2. There is no legal limit on the amount of cash you can take into the US. However, if you are bringing more than $10,000 total in monetary instruments (i.e. includes cash, money orders etc.) then you must declare this to US customs/border control when you enter the US. They won't stop you from entering with that much money, they just want to know about it. So, it might be simpler if you bring less than this amount.
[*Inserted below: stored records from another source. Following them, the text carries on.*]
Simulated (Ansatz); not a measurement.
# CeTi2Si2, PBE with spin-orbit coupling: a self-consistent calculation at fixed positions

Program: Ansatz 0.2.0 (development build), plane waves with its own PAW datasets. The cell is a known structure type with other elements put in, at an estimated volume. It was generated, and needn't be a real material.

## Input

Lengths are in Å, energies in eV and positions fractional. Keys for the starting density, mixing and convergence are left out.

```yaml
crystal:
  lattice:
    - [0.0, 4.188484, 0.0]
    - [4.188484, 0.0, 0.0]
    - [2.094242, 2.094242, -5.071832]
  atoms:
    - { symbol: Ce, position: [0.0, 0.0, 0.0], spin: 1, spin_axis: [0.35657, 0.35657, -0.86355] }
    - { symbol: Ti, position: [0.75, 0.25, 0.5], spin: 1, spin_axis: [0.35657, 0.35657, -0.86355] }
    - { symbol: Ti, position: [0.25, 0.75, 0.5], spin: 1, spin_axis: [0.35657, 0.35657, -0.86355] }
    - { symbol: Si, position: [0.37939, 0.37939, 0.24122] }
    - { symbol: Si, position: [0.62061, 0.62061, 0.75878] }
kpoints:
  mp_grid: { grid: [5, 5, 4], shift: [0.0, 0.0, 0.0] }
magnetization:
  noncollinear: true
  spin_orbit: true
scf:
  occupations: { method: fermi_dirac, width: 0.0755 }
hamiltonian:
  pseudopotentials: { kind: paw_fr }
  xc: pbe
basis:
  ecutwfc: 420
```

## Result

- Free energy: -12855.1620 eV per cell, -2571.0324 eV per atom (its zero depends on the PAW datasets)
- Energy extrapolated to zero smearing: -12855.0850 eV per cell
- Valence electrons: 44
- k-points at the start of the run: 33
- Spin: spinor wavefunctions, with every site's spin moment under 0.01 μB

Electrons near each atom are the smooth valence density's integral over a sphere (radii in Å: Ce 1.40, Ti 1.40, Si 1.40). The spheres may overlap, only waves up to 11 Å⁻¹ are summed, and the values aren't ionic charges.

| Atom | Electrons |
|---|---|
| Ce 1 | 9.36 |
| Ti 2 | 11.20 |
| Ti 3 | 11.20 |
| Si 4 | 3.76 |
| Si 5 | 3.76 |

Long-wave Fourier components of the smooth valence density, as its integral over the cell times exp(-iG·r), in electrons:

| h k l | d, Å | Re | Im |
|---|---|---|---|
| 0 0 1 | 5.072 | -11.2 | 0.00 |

3. US banks are very inefficient. There are huge delays when you try to cash a cheque from another country in the US. It could take up to 4 weeks and they will charge you a bad exchange rate. What I did (from Canada) was open a US dollar bank account in my Canadian bank and then moved my Canadian money into that US dollar bank account. When I was ready to move, I withdrew money from the US dollar bank account as a money order (each money order is limited to $2500 but you can take as many money orders as you need). These money orders are drawn from a US bank (the address on the money order is a US location that my Canadian bank has access to) and my Canadian bank did not charge any fees for this service. When I got to the US, I deposited these money orders and they were treated as if I had a cheque from any other US bank so for a new customer like me, the delay in getting access to most of the funds was 3-4 days (they made a small portion of it available right away).

If you are from a country without ability to create US dollar bank accounts, you could still see if they will issue US money orders for you---the thing you're looking for is that the funds are drawn from a US bank.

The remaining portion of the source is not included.